RECIFE, Brazil (WOMENSENEWS)–Monica, 22, got married at age 21, but has already divorced her husband.
"Our marriage lasted six months, but it feels like it has been 10 times longer," says Monica, who requested her name be changed for safety reasons.
She says her ex-husband insulted her daily, accused her of doing things incorrectly and forced her to ask for his forgiveness, although she says she didn’t do anything wrong. He once accused her of having an affair because she spent too long at the grocery store, she says, and then refused to let her leave their house in Recife, the capital of Pernambuco, a state in northeastern Brazil.
"As if it was not enough, he used to order me to keep smiling, saying I did not have anything to be angry about and that I should not be ungrateful for everything that he did for me," she says.
When he threatened to kill her, she decided to leave him. With her family’s support, she escaped one day when he wasn’t home.
Police accompanied her to obtain her belongings from their home. The Public Ministry, the institution responsible for ensuring citizens’ rights and constitutional rules here, helped her press charges against her ex-husband for the death threat.
Now she is a trainee at a local company and says she wants to go back to school. But she is still undergoing psychological treatment and regularly visits the municipal assistance center for domestic violence victims.
Domestic violence incidences in Brazil have decreased slightly during the past decade–a woman here is battered about every 24 seconds now instead of every 15 seconds as in 2001, according to a 2010 report by the Perseu Abramo Foundation, a Brazilian political think tank. Husbands and boyfriends are the chief perpetrators.
A Private Matter
While less than 10 percent of men said they would hit a wife or girlfriend, 25 percent said they knew a close relative and nearly half said they knew a friend or acquaintance who had, according to the report. One in five women said they’d been victims of domestic violence, but this number doubled when the women were made aware of the 20 different types of abuse.

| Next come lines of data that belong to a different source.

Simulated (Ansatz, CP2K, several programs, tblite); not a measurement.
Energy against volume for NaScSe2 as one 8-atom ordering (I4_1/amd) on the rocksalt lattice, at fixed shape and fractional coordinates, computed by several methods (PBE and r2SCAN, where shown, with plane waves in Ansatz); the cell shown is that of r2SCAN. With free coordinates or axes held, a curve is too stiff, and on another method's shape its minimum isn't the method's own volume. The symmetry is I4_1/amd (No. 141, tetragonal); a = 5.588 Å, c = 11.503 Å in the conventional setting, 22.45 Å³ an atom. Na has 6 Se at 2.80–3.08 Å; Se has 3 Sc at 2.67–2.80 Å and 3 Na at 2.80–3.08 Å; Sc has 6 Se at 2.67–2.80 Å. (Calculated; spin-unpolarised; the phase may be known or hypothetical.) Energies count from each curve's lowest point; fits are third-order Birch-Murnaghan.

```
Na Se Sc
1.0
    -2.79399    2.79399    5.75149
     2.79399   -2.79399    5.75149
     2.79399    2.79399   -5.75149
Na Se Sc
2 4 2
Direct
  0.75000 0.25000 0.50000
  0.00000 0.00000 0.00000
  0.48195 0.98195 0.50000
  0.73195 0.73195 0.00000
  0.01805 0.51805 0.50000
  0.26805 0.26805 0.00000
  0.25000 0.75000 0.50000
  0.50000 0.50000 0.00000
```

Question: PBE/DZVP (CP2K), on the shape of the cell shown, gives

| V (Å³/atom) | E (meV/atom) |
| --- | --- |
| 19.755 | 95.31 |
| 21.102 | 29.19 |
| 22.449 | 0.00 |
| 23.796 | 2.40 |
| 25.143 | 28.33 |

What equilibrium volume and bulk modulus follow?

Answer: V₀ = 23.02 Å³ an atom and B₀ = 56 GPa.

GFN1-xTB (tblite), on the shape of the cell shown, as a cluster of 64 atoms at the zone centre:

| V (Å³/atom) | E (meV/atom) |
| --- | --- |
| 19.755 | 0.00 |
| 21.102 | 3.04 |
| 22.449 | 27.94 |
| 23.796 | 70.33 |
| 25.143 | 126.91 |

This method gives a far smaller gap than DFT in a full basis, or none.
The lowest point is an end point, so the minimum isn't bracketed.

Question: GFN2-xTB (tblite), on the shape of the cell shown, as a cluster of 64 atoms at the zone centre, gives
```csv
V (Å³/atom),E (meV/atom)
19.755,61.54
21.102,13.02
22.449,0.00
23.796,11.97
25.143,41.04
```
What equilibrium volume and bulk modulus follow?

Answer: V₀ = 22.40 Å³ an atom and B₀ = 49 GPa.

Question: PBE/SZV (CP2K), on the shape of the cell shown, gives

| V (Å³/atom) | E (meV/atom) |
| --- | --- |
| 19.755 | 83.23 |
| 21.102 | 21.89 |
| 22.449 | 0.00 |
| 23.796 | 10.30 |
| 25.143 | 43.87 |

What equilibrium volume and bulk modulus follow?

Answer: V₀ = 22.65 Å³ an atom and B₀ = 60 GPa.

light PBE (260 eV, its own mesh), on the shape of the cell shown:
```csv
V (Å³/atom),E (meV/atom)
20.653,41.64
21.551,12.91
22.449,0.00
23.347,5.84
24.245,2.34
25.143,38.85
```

Domestic violence worldwide has long been considered a private matter by neighbors, the community and the government, according to the United Nations.
The victims felt very exposed while bringing to the public sphere the problems that they wanted to have solved "within the walls of their homes," says Anne Marrye de Deus, a psychologist who worked for a victim referral center.
Survivors cited fidelity, women’s desire for autonomy and men’s aggressive predispositions as the top reasons for domestic violence in Brazil, according to the foundation report.
Others say domestic violence is tied into the country’s history and culture.
"There is a very expressive culture of violence against women in Brazil," says Marilia Montenegro, a criminal law professor and domestic violence researcher. "The role of the woman has always been very domestic, very restricted to the privacy of households, strongly permeated by patriarchalism."
Criminal prosecutor Sineide Maria de Barros says that most men here are socialized to believe that their desires outweigh women’s. She added that women lack financial independence, creating a higher tolerance for gender-based violence.
The Brazilian parliament passed a domestic violence law in 2006. It is named for Maria da Penha, a Brazilian woman whose husband received only two years in prison for trying to kill her twice and leaving her paraplegic.
The law defined domestic violence clearly for the first time in Brazil and tripled the severity of sentences, according to the Organization for Economic Co-operation and Development.
Time and Will Needed
"The Maria da Penha Law established many changes, both in the definition of crimes and in judicial procedures," psychologist de Deus says. "However, just like all changes, time and will are needed in order to deconstruct something old and rooted in society."
Montenegro says the law has many positive aspects, including public policy implementation and the creation of courts specifically for women, but is weak in criminal and procedural law.
"Criminal law, in general, creates a false expectation to society," Montenegro says. "It sometimes works as a ‘makeup’ for certain situations that demand a much more comprehensive approach, including, for instance, economic and educational investments."
Criminal prosecutor de Barros says that the law has also made victims more afraid to denounce their aggressors because the punishment is more severe and they lack financial autonomy, love the perpetrators or fear raising the children alone. She says that complaints filed annually in the region where she works declined from around 4,000 before the law to around 2,000 after the law.
The state government and civil society organizations in Pernambuco are working to complement the federal law.
Cristina Buarque, Pernambuco’s state secretary for women’s policies, leads programs to tackle domestic violence from three fronts: health, law and education.
Curumim Group encourages women’s political participation to promote gender equality, while the Papai Institute recruits men to achieve this aim.
University student Italo Ribeiro says his organization, React and Change, focuses on youth because they constitute the majority of perpetrators and victims of gender-based violence.
"It is necessary that women and men join their efforts for a reorganization of the principles that structure society," psychologist de Deus says. "This way, violence will not be anymore a resort for the maintenance of unequal power relations."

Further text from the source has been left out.